College dropouts costing U.S. billions

College dropouts are costing U.S. taxpayers billions of dollars at a time when states are struggling with huge budget shortfalls and the nation's leaders are pursuing a "college completion agenda," according to a new report to be released today.

The analysis from the Washington, D.C.-based American Institutes for Research says college students who did not make it to their sophomore year caused taxpayers more than $9 billion in direct subsidies from the state and federal government. Between 2003 and 2008, the latest data available in the analysis, states appropriated nearly $6.2 billion for colleges and universities to help pay for the education of students who did not return for a second year, according to the report. In grants, states gave more than $1.4 billion and the federal government more than $1.5 billion to nonreturning students.

The Institutes for Research, a nonpartisan not-for-profit organization that conducts behavioral and social science analysis, found Missouri allocated $142.5 million over the period to help pay for dropouts.

The report comes as the Obama administration pushes an initiative to raise the United States' status as the nation with the highest concentration of college-educated adults in the world.

"In recent years, we have failed to live up to our opportunity legacy, especially in higher education," President Barack Obama recently said. "In just a decade, we've fallen from first to ninth in the proportion of young people with college degrees. That not only represents a huge waste of potential; in the global marketplace it represents a threat to our position as the world's leading economy."

In a news release on its report, the Institutes for Research said, "The nation will have a difficult time reaching the administration's policy goals if we continue to spend so much money on students who don't even finish the first lap, let alone fail to cross the finish line."

The rate of first-time, full-time undergraduates who completed the first academic year has risen in Missouri's higher education system in recent years, according to the Missouri Department of Higher Education. From fall 2007 to fall 2008, the rate was 75 percent for the state's four-year public institutions and 48 percent for two-year institutions.

"We're quite concerned about the dropout rate," said Kathryn Love, spokeswoman for the Department of Higher Education. "For a long time it seemed like the emphasis was on enrolling. Now we realize you can get them into college but there's a tremendous attrition rate when they get there."
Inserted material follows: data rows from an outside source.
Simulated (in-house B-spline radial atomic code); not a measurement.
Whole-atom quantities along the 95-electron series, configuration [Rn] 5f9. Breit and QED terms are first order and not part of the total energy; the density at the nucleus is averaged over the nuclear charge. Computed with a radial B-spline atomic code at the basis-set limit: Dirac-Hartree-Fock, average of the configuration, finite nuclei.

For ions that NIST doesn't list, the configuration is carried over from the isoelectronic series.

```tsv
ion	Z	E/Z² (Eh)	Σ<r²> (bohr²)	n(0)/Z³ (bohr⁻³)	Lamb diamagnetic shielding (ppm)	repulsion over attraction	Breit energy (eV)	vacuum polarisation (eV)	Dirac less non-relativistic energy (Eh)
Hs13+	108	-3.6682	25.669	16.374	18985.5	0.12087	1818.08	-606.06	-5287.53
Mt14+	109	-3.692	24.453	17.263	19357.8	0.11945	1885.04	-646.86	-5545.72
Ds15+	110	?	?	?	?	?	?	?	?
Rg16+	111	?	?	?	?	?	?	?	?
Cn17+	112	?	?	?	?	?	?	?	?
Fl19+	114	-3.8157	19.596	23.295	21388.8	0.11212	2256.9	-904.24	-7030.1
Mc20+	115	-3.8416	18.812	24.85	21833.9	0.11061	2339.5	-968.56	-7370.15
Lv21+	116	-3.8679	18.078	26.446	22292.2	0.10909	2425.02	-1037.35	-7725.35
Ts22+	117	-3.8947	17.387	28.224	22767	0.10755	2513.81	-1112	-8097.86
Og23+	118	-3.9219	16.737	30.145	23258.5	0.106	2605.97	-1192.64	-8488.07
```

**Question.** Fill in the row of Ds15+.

Love said higher education must focus on retention, which requires keeping students in school and moving toward graduation.

"In an economic downturn, that puts a lot more pressure on students, a lot of whom are working two, three jobs supporting families," she said. "That makes it difficult to stay in school."

Southeast Missouri State University's most recent graduation rate (students graduating within six years) was 52 percent.

Nationally, it is anticipated 30 percent of students who start college this fall will not return to that college next year. About 60 percent of students graduate from four-year institutions within six years.

"When students enroll in a college or university and drop out before the second year, they have invested time and money only to see their hopes and dreams of a college degree dashed," the Institutes for Research report said. "These costs can be heartbreaking for students and their families, but the financial costs to states are enormous."

The report finds subsidies approach $10,000 per student per year.

Holt said the research must be placed in context, that there is a lot of churning in college enrollment and just because a student may drop out doesn't men the student won't complete the degree years down the road. He does admit the cost to universities in lost future revenue can add up when calculating the effect of dropouts.

"But you have to calculate the off-setting cost of not offering those [educational] opportunities," he said. "What would you do, shut it down? Then what would happen?"

The report doesn't get into answers. American Institutes of Research, which also markets educational materials, assessments and other products, provides the data; it's up to policymakers to do something with it, a company official said.